Thread parallelism¶

Learning outcomes

I can schedule jobs with thread parallelism
I can explain how jobs with thread parallelism are scheduled
I can explain how Julia/MATLAB/R code makes use of thread parallelism
I can explain the results of a correct benchmark
I can explain the results of an incorrect benchmark
I can argue why I should stick to my programming language, even if it is not the fastest

For teachers

Teaching goals are:

Schedule and run a job that needs more cores, with a calculation in their favorite language
Learners have scheduled and run a job that needs more cores, with a calculation in their favorite language
Learners understand when it is possible/impossible and/or useful/useless to run a job with multiple cores
Learners can argue why they should stick to their programming languages, even if it is not the fastest

Prior:

What is thread parallelism?
Why use thread parallelism?
Are there other ways to make your code run faster?
What is a benchmark?
Why do a benchmark?

Feedback:

When to use parallel computing?
When not to use parallel computing?

Status overview

HPC cluster	Julia	MATLAB	R	Other comments
Alvis	Unknown	Unknown	Unknown	.
Bianca	Unknown	Unknown	Unknown	.
COSMOS	Yes	No	Yes	.
Dardel	Yes	No	Yes	.
Kebnekaise	Yes	No	Yes	.
LUMI	Unknown	Unknown	Unknown	.
Rackham	Yes	No	Yes	.
Pelle	Yes	No	Yes	.
Tetralith	Yes	No	Yes	Seems to eat up jobs

Prefer this session as a video?

The watch the YouTube video R-Julia-MATLAB course, advanced day: Thread parallelism

Why thread parallelism is important¶

Because it is one way to speedup (pun intended) the calculation.

Goal¶

In this session, we are going to benchmark thread parallelism, as we should not make claims about performance without measurements [CppCore Per.6].

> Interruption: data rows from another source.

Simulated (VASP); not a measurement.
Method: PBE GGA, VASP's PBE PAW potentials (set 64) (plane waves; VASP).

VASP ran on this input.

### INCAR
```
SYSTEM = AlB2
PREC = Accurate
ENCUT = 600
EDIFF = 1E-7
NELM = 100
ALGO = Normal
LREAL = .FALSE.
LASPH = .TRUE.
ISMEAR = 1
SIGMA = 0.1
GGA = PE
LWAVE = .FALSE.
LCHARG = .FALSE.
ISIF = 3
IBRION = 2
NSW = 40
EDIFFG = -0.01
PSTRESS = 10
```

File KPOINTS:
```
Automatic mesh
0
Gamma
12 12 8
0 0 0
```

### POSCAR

flowchart TD user[User] benchmark_script[Benchmark script] slurm_script[Slurm script] r_script[R script] julia_script[Julia script] matlab_script[MATLAB script] user --> |Account, language| benchmark_script benchmark_script --> |Account, language, number of cores| slurm_script slurm_script --> julia_script slurm_script --> matlab_script slurm_script --> r_script

Benchmark script¶

benchmark_2d_integration.sh is the script that starts a benchmark, by submitting multiple jobs to the Slurm queue, using the Slurm script below.

The goal of the benchmark script is to do a fixed unit of work with increasingly more cores.

As the script itself only does light calculations, you can run it directly. Here is how to call the script:

bash benchmark_2d_integration.sh [account] [language]

Why not call the script with ./benchmark_2d_integration.sh?

Because that would require one extra step: to make the script executable.

For example:

bash benchmark_2d_integration.sh staff r

If you use the incorrect spelling, the script will help you.

Slurm script¶

This is the script that schedules a job with thread parallelism.

The goal of the script is to submit a calculation that uses thread parallelism, with a custom amount of cores.

This Slurm script is called by the benchmark script, i.e. not directly by a user. If the Slurm script is absent, the benchmark script will (try to) download it for you.

How do I run it anyways?

You do not, instead you will run the benchmark script below.

However, you can run it as such:

sbatch -A [account] -n [number_of_cores] do_[language]_2d_integration.sh

For example:

sbatch -A staff -n 1 do_r_2d_integration.sh

# On Dardel
sbatch -A staff -n 1 -p main do_r_2d_integration.sh

There are 3 Slurm scripts, 1 per language:

Language	Script with calculation
Julia	do_julia_2d_integration.sh
MATLAB	do_matlab_2d_integration.sh
R	do_r_2d_integration.sh

Each of these Slurm scripts are called by the benchmark script, where the benchmark script supplies the desired number of cores.

Language script¶

This is the code (in your favorite language) that performs a job with thread parallelism.

The goal of the language script is to have a fixed unit of work that can be done by a custom amount of cores.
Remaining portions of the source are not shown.